Technical Analysis

Nasdaq (NQ) Futures Technical Outlook

In today’s technical analysis, we’re looking at NASDAQ 100 E-mini Futures (NQ) with key levels, indicators, and the volume profile. NQ has been rallying like most indices now up over 37% for the past year. There has been a slight consolidation after the August pullback which is to be expected as traders who were long take profits. However, the buying power is still very strong as the chart continues to make higher highs and higher lows. The question is whether the bulls will be strong enough to break above the all-time high or not.

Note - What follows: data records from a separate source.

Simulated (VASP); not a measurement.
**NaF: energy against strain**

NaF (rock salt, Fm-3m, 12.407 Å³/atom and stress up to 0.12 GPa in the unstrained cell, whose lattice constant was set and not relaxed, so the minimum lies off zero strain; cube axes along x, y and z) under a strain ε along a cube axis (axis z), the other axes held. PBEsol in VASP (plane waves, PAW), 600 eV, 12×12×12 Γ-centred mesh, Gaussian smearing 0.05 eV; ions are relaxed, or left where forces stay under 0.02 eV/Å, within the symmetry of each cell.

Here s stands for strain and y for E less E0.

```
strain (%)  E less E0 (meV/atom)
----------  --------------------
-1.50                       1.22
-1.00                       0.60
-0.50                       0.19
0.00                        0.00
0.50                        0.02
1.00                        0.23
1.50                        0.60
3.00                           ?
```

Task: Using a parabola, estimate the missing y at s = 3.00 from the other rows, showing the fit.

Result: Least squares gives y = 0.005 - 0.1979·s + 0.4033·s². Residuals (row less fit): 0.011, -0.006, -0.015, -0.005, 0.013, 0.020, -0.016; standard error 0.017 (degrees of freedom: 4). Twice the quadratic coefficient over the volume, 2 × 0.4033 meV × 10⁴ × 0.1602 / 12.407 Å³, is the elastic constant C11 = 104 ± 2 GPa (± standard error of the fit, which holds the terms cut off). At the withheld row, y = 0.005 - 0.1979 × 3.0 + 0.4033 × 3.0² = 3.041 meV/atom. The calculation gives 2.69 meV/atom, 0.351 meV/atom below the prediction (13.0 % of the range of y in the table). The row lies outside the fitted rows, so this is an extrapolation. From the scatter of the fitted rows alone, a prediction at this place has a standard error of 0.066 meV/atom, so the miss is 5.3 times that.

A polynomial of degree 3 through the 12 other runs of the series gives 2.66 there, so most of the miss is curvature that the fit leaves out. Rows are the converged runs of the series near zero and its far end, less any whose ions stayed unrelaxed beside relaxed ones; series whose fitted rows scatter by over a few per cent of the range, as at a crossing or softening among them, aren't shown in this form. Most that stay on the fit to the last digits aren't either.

NQ daily chart with volume profile on oneup trader funded trader program

Key Levels and Observations:

  1. Point of Control (POC):
  • The thick red line on the volume profile marks the POC, which is near 19,766. This level represents the price where the highest volume of trading has occurred, making it a significant support level. Price has bounced off this area recently, indicating its strength as support. If we see the price drop and test this level once more, it is likely that we will see this level continue to hold the price up for at least a while. We are going to have to see a significant economic event to cause a drop below this price in the short term. There’s also a rising trendline extending from the mid-August lows, which intersects near the 19,900 level. This confluence with the POC adds more conviction that this area will act as support.

Resistance Levels:

    • All-time high (ATH) at 21,086 acts as the main overhead resistance.
    • R1 Pivot Resistance is at 21,086.25, which aligns closely with the ATH.
    • R2 Pivot Resistance is at 21,911.25, which could be a longer-term target in a strong uptrend.

    Trading Opportunities:

    Bullish Trade Setup (Buy at POC support):

      • Entry: Look for entries around the 19,766 level, where the POC and the 50-day SMA converge. If the price dips towards this level again, it would be an excellent opportunity to buy into support with a tight stop.
      • Stop-Loss: Set a stop slightly below the rising trendline and 100-day EMA, around 19,500 to give the trade room.
      • Targets:
        • First target: 20,399.50 (current price area for quick profit-taking).
        • Second target: 21,086 (ATH resistance).
        • Third target: 21,911.25 (R2 Pivot Resistance) for an extended move.

      Bearish Trade Setup (Fade the ATH resistance):

        • Entry: If the price reaches the ATH area of 21,086 and shows signs of reversal (candlestick patterns like shooting star, bearish engulfing), you could take a short position expecting a pullback towards the POC or trendline.
        • Stop-Loss: Above 21,100 to 21,150 (above the R1 Pivot and ATH).
        • Targets:
          • First target: 20,399 (current price and minor support).
          • Second target: 19,900-19,766 (trendline and POC support area).

        Breakout Play (Long above ATH):

          • If the price breaks above the 21,086 ATH with strong volume and momentum, you could take a breakout trade.
          • Entry: Above 21,100.
          • Stop-Loss: Below 21,000.
          • Targets:
            • First target: 21,911 (R2 Pivot Resistance).
            • Longer-term target: 22,000.

          Final Call:

          • Short-term: Bullish above 19,766 with a target of 20,399 and 21,086.
          • Medium-term: Watch for potential breakout or rejection at the ATH. A breakout would turn the outlook more bullish toward 21,911.
          • Long-term: Bullish as long as the trendline and POC support holds, but pay attention to signs of exhaustion near resistance zones.